6. A coated fabric according to claim 1 wherein the liquid coating includes barium metaborate.

7. A coated fabric according to claim 6 wherein selected flame retardant chemicals also function as plasticizers.

8. A coated fabric according to claim 6 wherein said selected chemicals include chlorinated paraffin (40% Chlorination) and 2-ethylhexyl diphenyl phosphate.

9. A coated fabric according to claim 6 wherein the barium metaborate is at least fifteen percent (15%) of the solids content of the coating.

10. A coated fabric according to claim 1 wherein the binder is a mixture of polyvinyl chloride polymer and a blocked urethane polymer system.

11. A coated fabric according to claim 10 wherein the polyvinyl chloride polymer contributes to the flame retardant system.

12. A coated fabric according to claim 1 wherein the flame retardant chemicals comprise more than seventy percent (70%) of the coating.

13. A coated fabric according to claim 12 wherein the flame retardant chemicals include antimony trioxide, decabromodiphenyl oxide and zinc borate.

14. A coated fabric according to claim 13 wherein the antimony trioxide, decabromodiphenyl oxide and zinc borate comprise more than fifty percent (50%) of the coating.

15. A coated fabric according to claim 12 wherein the flame retardant chemicals include antimony pentoxide, decabromodiphenyl oxide and barium metaborate.

16. A coated fabric according to claim 15 wherein the antimony pentoxide, decabromodiphenyl oxide and barium metaborate comprise more than fifty percent (50%) of the coating.

17. A coated fabric according to claim 1 wherein the thermosetting blocked urethane is less than ten percent (10%) of the coating.

18. A coated fabric according to claim 17 wherein the thermosetting blocked urethane is a blocked polyester/polyether urethane prepolymer.

19. A coated fabric according to claim 17 wherein the thermosetting blocked urethane is a blocked polyether urethane prepolymer.

20. A coated fabric according to claim 17 wherein the thermosetting blocked urethane is a blocked polyester urethane prepolymer.

21. A coated fabric according to claim 1 which weighs a maximum of thirteen and one-half (13.5) ounces per square yard.

22. A coated fabric according to claim 21 wherein the substrate weighs no more than eight (8) ounces per square yard.

23. A coated fabric according to claim 1 wherein the liquid coating includes a cure agent to cross-link and/or chain extend the urethane prepolymer after unblocking.

24. A coated fabric according to claim 23 wherein the cure agent is N,N,N¹,N¹ -tetrakis (2-hydroxypropyl) ethylene diamine.

25. A coated fabric according to claim 23 wherein the cure agent is (bis(p-aminocychlohexyl)methane).

26. A coated fabric according to claim 1 wherein the urethane blocking agent is methyl ethyl ketoxime.
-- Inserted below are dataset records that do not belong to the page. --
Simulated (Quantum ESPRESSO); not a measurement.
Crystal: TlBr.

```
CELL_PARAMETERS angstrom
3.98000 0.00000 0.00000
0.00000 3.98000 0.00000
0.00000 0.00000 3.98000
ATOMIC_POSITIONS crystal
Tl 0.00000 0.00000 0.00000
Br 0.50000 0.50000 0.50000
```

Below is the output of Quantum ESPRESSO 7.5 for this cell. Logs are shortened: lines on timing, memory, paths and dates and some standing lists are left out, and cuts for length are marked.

27. A coated fabric according to claim 1 wherein the synthetic fibers are essentially untwisted continuous polyester filaments.

28. A coated fabric according to claim 27 wherein the woven substrate contains at least forty-four (44) warp yarns per inch and thirty-two (32) filling yarns per inch.

29. A coated fabric according to claim 28 wherein the liquid coating is applied to all surfaces of the woven substrate.

30. A coated fabric according to claim 1 wherein the polymeric binder is polyvinyl chloride.

31. A coated fabric according to claim 1 wherein the polymeric binder is polyvinyl acetate.

32. A coated fabric according to claim 1 wherein the polymeric binder is chlorinated polyethylene.

33. A coated fabric according to claim 1 wherein the polymeric binder is acrylic.

34. A coated fabric formed of a substrate tightly woven from flat filaments, a liquid composition including flame retardants, a polymeric binder and a thermosetting blocked polyester/polyether urethane prepolymer applied to the substrate, and then cured by heat to unblock the urethane and adhere the thermoset coating to the substrate.

35. A coated fabric according to claim 34 wherein the polymeric binder is polyvinylchloride.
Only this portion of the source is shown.